Crow Wing County commissioners voted to add a grant-funded public health nurse to support cannabis and broader substance-use prevention work.
Tammy Luebke, adult services manager for Community Services, told the board the county received a $116,561.28 award for cannabis and substance-use prevention and asked the board to approve a new public health nurse position funded by the award and by public health foundation dollars. "This is work that we are required to do by MDH," Luebke said, referring to the Minnesota Department of Health.
The position's responsibilities will include participating in site visits, completing grant reconciliation with MDH, joining scheduled MDH calls and evaluation activities, running technical assistance webinars and trainings, and conducting prevention work in the community. Luebke said the position will "partner with our [opioid?] coordinator to ensure that we're not duplicating any efforts." She also told commissioners the position is fully funded by the grant and foundation funds and "will not be or have an impact to the levy." Board members asked whether the funding could cover other substance-prevention activities beyond cannabis; Luebke responded the position "can be used for all substance abuse prevention activities" while noting cannabis is the priority area.
Commissioner Barrow moved to approve adding the position; Commissioner Haug seconded. During the roll call one commissioner stated, "I voted no," and the clerk recorded the final tally as four yeses and one no. The motion carried.

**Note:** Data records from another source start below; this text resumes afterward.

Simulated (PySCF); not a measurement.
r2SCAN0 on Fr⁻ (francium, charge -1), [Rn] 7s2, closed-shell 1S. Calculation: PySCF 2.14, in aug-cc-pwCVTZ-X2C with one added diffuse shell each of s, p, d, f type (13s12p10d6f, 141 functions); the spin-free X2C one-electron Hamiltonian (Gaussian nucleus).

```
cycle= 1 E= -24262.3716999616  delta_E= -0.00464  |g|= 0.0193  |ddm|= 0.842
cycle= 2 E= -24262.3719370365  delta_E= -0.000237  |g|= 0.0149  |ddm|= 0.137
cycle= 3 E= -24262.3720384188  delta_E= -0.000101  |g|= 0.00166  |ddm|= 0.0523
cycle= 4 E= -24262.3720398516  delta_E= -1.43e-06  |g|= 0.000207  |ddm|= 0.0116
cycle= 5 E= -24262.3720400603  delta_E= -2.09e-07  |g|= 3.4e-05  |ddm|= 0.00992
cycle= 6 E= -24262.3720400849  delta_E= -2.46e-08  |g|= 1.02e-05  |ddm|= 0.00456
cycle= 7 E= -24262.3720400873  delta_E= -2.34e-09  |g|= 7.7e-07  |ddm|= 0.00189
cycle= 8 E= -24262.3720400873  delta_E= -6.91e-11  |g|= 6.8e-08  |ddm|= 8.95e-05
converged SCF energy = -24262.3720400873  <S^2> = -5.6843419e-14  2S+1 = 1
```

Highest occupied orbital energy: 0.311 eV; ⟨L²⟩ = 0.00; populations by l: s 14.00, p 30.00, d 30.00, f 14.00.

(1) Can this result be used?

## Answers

The board and staff clarified that the job is contingent on the grant: if the funding ends, the county will not continue the position. Luebke confirmed that contingency during the discussion.
Why it matters: the hire expands the county's capacity to meet state grant requirements and deliver local prevention services without drawing on levy funds.
Ending: County staff will proceed with creating the position on the approved funding basis and will implement the grant activities required by MDH.